Rather like the cocktail dress, it never went entirely out of fashion. It's just that, for now, it's the topic on everyone's lips. Here in Ontario, the workshop du jour (including refreshments, a name tag and a pre-sharpened pencil) tells teachers how to grade their students using four stylish categories: knowledge and understanding; thinking and inquiry; communication; and application.
Every assignment must cover each one, and come complete with a tailor-made rubric brimming with pizzazz: "Student demonstrates understanding of cause and effect with moderate success."

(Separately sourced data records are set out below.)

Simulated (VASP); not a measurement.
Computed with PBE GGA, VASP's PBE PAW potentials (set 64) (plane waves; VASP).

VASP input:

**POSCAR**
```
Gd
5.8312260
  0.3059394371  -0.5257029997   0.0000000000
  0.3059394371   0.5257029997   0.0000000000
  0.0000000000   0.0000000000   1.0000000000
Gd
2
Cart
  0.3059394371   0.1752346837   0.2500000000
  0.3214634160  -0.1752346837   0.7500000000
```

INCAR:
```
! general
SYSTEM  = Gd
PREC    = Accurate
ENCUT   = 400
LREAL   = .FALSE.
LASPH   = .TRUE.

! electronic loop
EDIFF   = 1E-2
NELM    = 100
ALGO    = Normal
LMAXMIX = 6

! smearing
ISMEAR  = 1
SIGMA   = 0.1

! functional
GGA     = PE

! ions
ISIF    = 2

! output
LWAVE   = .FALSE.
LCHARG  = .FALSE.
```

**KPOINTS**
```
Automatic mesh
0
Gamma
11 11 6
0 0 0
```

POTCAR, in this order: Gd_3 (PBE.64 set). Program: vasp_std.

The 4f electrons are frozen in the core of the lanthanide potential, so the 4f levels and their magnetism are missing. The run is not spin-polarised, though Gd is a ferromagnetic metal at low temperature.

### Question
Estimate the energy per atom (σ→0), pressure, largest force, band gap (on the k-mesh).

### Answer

Perhaps most importantly for the fashion-conscious teacher (although we prefer the word "educator" this season), letter grades and percentages are out. They're just so 1997. We use levels 1 to 4 : 3 is the provincial standard, 4 is tremendous, and 1 is crap. Got that?
Younger teachers, the ones who know that double-breasted suits are on the brink of a revival, are lapping it up. Their older colleagues are more cynical, and would much rather figure out their pupils' marks with a calculator, just as they always have. As far as they're concerned, Ontario's new levelling system is a whim that will soon be looked back on with embarrassment and shame. Like Ugg boots, then, or jeans with elasticated bottoms.
But perhaps the oldies have a point. In the past five years we've had more hot topics than we can handle. In 2001, it was literacy, especially where reluctant readers were concerned. Our provincial government introduced a literacy test that was compulsory for all high-school graduates, local education authorities hired literacy co-ordinators, men with sinister-looking beards set up literacy consultancies, and publishers began churning out books to, well, promote the love of books. These are still going strong (the series editor I know drives a fantastic BMW), but are beginning to feel a little tired. At least literacy had a good run until it was time for numeracy.
Did you know, for example, that many pupils are unable to make connections between the sums they do in maths class, other aspects of the curriculum and transactions in everyday life? Yes, I'm sure you did. But until literacy was a bit passe, we left the whole numbers thing at the back of the wardrobe. Then, of course, numeracy became hot, responsible for the creation of numerous PowerPoint presentations, the consumption of egg sandwiches in conference rooms and the publication of another slew of books. Teachers of all subjects had to integrate numeracy into their lessons, saying things such as, "Turn to page 42!"
Then came the gender issue. Boys are not doing as well as girls, you know.
Most of them would rather play on skateboards than do homework. Fewer of them are getting good marks and going to university, and there's an exceedingly slim chance that males are at risk of losing world domination.
Some Canadian schools responded to this crisis with single-sex classrooms for core subjects. And serious TV stations made documentaries in which middle-class mothers cried because their sons wouldn't read Harry Potter.
Such poignant scenes meant that the gender crisis lasted a while, until assessment kicked in, which brings us up to date. Except I'm writing this in the aftermath of a spate of school shootings - first here in Canada and later in the United States. It's no surprise that school violence has suddenly become the big issue, or that I've just joined a safe schools committee with new government funding.
To call this concern a passing fad would be ridiculously inappropriate, but it does illustrate just how reactive we are as a profession. Something happens and we respond, until the next thing comes along. I'm not saying that we'll stop worrying about bullying and the too-easy availability of guns, but as another need is identified we'll jump in to meet it.
So it makes sense that those cynical older teachers often arrive for professional development days and ask, "What is it this time?" And that they shake their heads when trivial concerns, such as whether we use numbers or letters to grade pupils, monopolise our time.
I often think of them on my way home from school, when I pop into the local faculty of education. The lure is an ever-changing stack of ex-library books that are free for the taking, and that makes up a messy, slightly embarrassing kind of teaching history (Please, no - not an essay on ditto machines!) How fickle we are. And how certain, back in 1977, that we had curriculum licked. Nevertheless, I do bring some of the books home.
You never know when they'll be back in fashion.